MCKERROW – Dozens of supporters joined the rolling road blockages in McKerrow this past Saturday afternoon for a peaceful solidarity protest in support of the Wet’suwet’en hereditary chiefs who are opposed to a liquefied natural gas (LNG) pipeline on their traditional unceded territory, the closest solidarity protest to Manitoulin Island for this issue that has sparked disruptions nationwide.
“I’m here for the people, the water and the Earth. We need to take care of her; she needs our help right now,” said Marjorie Beaudry, one of the organizers of the rally. She has previously joined Idle No More protests and organized a protest against children’s aid societies after two of her grandchildren died within their care.
“I’ve been seeing a lot of negative remarks about blockades from a lot of different races and they’re not fully understanding why we’re standing up, why we’re doing these protests. We’re standing up for our rights, our land, our water, all of Mother Earth; we’re not just standing up for our people, we’re standing up for future generations to come,” said 22-year-old Quinten Kaboni, who organized the rally.
He said he had seen numerous other communities in Canada and abroad staging solidarity events which is what motivated him.
The protest involved 15-minute traffic stoppages at the top of the hour. Protestors came with signs and flags, led prayers, smudged and hosted a round dance. Spirit Bear and a women’s group of hand drummers offered support.
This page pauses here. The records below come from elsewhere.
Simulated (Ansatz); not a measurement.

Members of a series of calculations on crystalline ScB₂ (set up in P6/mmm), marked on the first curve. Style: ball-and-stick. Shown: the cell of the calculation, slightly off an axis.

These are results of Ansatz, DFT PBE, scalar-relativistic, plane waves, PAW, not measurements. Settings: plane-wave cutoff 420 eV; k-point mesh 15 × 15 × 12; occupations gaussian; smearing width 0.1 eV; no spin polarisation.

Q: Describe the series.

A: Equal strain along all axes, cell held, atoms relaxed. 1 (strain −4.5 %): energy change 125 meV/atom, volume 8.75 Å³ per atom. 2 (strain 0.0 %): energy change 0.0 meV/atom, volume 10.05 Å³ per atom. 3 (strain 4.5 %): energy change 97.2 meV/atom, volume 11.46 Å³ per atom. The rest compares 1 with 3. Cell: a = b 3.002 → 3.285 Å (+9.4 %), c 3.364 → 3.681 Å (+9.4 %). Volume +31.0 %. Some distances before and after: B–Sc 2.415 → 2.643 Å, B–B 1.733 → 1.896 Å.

Divided response from drivers
As might be expected, reactions from drivers and passengers was mixed. Although many offered supportive honks and waves, several others made a thumbs-down gesture from their passing cars or chose to extend a different finger.
When the protesters entered the intersection at noon, a van forced its way through a gap in the pylons. Ontario Provincial Police stopped traffic further away from the intersections before the protesters walked onto the road for future hours.
A transport truck driver caught in the blockade complained that fossil fuels are what power the developed world and that the protesters’ clothes and cars would not be possible without the use of these energy sources.
Mr. Kaboni later responded to that by saying the use of fossil fuels is a modern reality that does not have to be the only way of running the world.
“Technology, gas, we didn’t have that back in the day. Yeah, us Native people, we use cars, we use gas, we didn’t all walk here,” said Mr. Kaboni.
He added that he has well wishes for those expressing negative remarks, such as those advocating for violence in online comment sections.
“I pray for those people too and their negative comments and their remarks, that they realize what they said is wrong … they’ll be happier for their children, and their children’s children.”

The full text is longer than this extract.